This is a very simple example but one that we, as consumers, should remember when dealing with companies. Companies should also read this to take note on how to treat customers properly.
As young parents, my wife and I order in food at least once a week. We don’t have a choice although we know that it’s not the best for us. We ordered a pizza , a dipping sauce and some drinks from a local pizza chain, Pizza Pizza. When the driver arrived he gave us our order but was missing the dipping sauce. When I noticed it was missing I asked him what happened.
Own up to Your Mistakes
The driver could have handled this in a few ways. He could have denied the mistake happened, blamed me, or laughed it off as a computer glitch. Instead he took full responsibility. He said he simply forgot them in the rush to get his orders delivered. I told him that my wife really enjoys the dipping sauce (the reason why we ordered them).
I could have handled this in two ways. I could have been irate, yelled at him and demanded that he compensate me for his own negligence or I could have taken a second approach – which I did. There are many pizza places around so I know that I can always go somewhere else but I happened to like Pizza Pizza. They’re generally reliable, they’re prices are good and I have not experienced many mistakes. I also know that this same driver will probably deliver my next pizza so is it worth it to turn into a crazed lunatic over this?
While I could have demanded a refund for the pizza or some other request that probably wouldn’t have been met, I kept my cool. I told the driver I understand that mistakes happen and that it’s not a big deal. The driver thanked me for being understanding and told me that he would make this up to me. While outwardly I kept a pleasant demeanour, I told myself that I would be watching these guys and not tolerate another mistake without letting the driver and possibly the head office hear about it.

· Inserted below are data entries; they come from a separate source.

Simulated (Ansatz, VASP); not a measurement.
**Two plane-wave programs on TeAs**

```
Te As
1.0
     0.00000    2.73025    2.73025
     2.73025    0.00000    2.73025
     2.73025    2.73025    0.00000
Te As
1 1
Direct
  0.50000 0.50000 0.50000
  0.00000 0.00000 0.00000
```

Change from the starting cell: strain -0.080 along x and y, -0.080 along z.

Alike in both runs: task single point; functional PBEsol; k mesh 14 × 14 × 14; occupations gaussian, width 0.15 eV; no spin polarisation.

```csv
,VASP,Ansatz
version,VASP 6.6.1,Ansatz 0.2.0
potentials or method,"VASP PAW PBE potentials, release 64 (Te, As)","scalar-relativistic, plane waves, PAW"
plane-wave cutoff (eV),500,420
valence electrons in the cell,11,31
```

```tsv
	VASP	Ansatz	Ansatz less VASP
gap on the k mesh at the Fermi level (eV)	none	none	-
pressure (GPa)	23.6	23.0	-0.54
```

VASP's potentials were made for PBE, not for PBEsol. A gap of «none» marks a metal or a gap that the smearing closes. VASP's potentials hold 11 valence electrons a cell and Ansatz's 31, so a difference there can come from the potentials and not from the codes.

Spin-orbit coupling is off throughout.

Sure enough, a week later when we get our next order, the driver arrived on time, with the correct order and had a smile on his face. And oh yes, he had something extra for us to make up for his mistake – free dipping sauces. He again thanked us for being so understanding the previous week.
You may be saying – this is over a stupid dipping sauce. How is this relevant to me? As I said, it’s a very simple example but the lessons run deep. If companies want to succeed, they need to train their employees on how to deal with mistakes that happen. Don’t shy away from them – take responsibility and make things right to the customer.
Enlightened customers should choose their battles carefully – know when to express your anger to show you mean business and think about the long-term consequences of your actions. That isn’t saying that you should let others take advantage of you and accept shoddy service. It’s a fine line but one you need to consider when you’re in these situations.